Visas for Hairdressing Work in the USA
Is now the time to consider looking overseas for a new beginning. It’s hard to know where to beginning when you take your first step. Amanda Gillespie, from Amanda Gillespie Inc, an agency which specialises in securing visas for performers and hairdressers, looks at the most frequently asked questions.
I’ve often thought about moving to America and I’ve heard about the O-1 working visa for people of ‘extraordinary ability’ like famous celebrity stylists or movie stars. A colleague told me that hairdressers can apply for this visa. Is this true?
The O-1 visa is for ‘people of extraordinary ability’. It’s for artists like hairdressers, make-up artists, designers and musicians, but also for business people, athletes or scientists.

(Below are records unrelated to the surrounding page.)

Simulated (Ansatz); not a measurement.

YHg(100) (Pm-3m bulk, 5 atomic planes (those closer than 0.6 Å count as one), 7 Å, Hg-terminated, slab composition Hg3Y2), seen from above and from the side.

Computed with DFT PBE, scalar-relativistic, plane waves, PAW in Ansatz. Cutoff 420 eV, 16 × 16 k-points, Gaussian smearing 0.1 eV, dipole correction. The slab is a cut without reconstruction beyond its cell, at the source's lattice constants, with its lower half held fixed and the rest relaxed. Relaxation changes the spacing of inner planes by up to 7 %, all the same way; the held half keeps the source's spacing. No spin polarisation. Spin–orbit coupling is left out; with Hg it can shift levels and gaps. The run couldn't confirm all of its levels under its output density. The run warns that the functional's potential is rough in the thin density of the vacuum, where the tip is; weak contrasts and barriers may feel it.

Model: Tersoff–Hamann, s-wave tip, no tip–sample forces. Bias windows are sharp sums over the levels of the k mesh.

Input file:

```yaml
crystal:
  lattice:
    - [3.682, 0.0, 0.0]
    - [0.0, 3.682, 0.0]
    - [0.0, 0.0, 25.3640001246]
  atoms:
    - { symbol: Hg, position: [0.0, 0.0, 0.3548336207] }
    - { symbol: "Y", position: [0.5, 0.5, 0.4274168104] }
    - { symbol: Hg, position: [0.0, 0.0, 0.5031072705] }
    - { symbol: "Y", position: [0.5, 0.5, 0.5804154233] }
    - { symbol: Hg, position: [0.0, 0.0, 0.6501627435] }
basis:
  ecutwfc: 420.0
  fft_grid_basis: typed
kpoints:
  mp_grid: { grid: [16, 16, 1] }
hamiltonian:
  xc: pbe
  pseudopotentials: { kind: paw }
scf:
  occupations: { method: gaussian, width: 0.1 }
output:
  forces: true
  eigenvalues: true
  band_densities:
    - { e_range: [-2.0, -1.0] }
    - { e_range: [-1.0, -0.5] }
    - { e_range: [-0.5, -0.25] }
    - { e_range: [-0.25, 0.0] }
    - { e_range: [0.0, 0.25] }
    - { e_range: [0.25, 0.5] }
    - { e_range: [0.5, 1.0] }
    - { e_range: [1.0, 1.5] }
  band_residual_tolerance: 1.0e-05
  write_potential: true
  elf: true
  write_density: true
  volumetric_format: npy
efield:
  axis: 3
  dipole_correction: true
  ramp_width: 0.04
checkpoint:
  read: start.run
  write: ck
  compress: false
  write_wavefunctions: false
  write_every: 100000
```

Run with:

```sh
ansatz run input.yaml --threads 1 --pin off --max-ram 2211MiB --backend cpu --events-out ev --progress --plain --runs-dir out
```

While the term ‘extraordinary ability’ can seem daunting or unattainable, many more people qualify for this visa than you might think.
Alternatively, there is the O-2, which is an assistant visa for someone who works with an O-1 holder.
What do I need to qualify for the O-1 visa?
If you’re working on photo shoots, then the case rests almost entirely on the number of tear-sheets you can compile; if you have upwards of 40, then you’re in a good place to consider this visa.
Even better is any press you have had no matter how big or small. If you’re doing salon work, you would need to give evidence of a celebrity client list and, ideally, press coverage on the salon that you work at.
If I go to the US it will be because I want to freelance and work with as many different people as possible. Is the O-1 a freelance visa?
There is no such thing as a freelance visa. The O-1 comes closest because it acknowledges the possibility of you having an agent as a sponsor as opposed to a full-time employer, and with an agent as a sponsor you can, of course, work with multiple clients.
I don’t have a US sponsor. Can I file for the visa without one?
A US sponsor (an employer or agent) is a necessary ingredient of the visa process. Often, hairdressers start the visa process and look for a sponsor at the same time.
The issue is a key one because having the visa can, in many cases, make it a little easier to connect to a sponsor: you’re that much further along in the process and so preparation and filing time become less of an issue.
Don’t let this put you off, as there are other options for people who qualify for the O-1 but can’t find a sponsor Stateside.
If I’m not ready, what can I do to eventually qualify for the visa?
The government grants O-1 eligibility by a point system – your ability to qualify comes down to how many categories of evidence you can submit with your case.
There are seven of these categories in total, and the O-1 requires you fulfill a minimum of three.
The sort of evidence that might satisfy the visa includes press on you or your projects; evidence of your participation in productions like fashion shoots or runway shows; letters from experts within your field; and your ability to charge high prices for your expertise or proof of teaching.
I think it would be exciting to work as a hairstylist in New York or Los Angeles but I currently work for myself and I’d want to do the same in the US. What are my options?
There is an investor visa (the E), which allows you to incorporate or set up your own business so you can work for yourself in the USA, but it carries a price tag – $100,000 or more.
However, the O-1 does allow you to have your own business sponsor your own visa.
I heard that British citizens automatically get a three-month visa. Surely I can work with this?
British citizens are able to enter the US on three-month tourist waiver but that waiver does not allow you to work.
This same waiver may be used for business purposes, but you still can’t receive money or payment from a US company.
Many artists use the waiver to pop in and out of America for a while. Check out the scene and make contacts, but overuse – coming into the country too frequently could lead to an unpleasant conversation at customs.
The waiver is discretionary, and if an agent thinks you’re abusing it by working illegally, you could be refused entry.
If you’re serious about working in the US, the waiver might allow you in for a short while, but you’d do well to start thinking about a proper employment visa sooner rather than later.
The consequences for working illegally are harsh and could bar you from returning to the US.
Do I have to live full time in America? I just want to be able to work in the US a few times a year for fashion week and shoots. Can I do that on an O-1 visa?
While the greencard does require a minimum residency, the O-1 does not. I have photographer clients who come into America about six times a year, sometimes for only a few days to cover their shoots.
The visa can be well worth it if you need to travel with a lot of equipment and you worry about getting past customs. Customs officials are well within their rights to deny you entry if they think you are planning to work and you haven’t got the correct visa.
Does the O-1 visa entitle me to work in America forever?
Unlike many other visas, there’s no limitation on the number of times you can renew an O-1. The O-1 commonly comes in three-year increments for the first application, then one or three years subsequently.
Once you receive an O-1, it becomes easier to renew it. This visa classification serves as a highly effective stepping-stone to a greencard. Often people apply for the O-1 a few times and eventually apply for the greencard.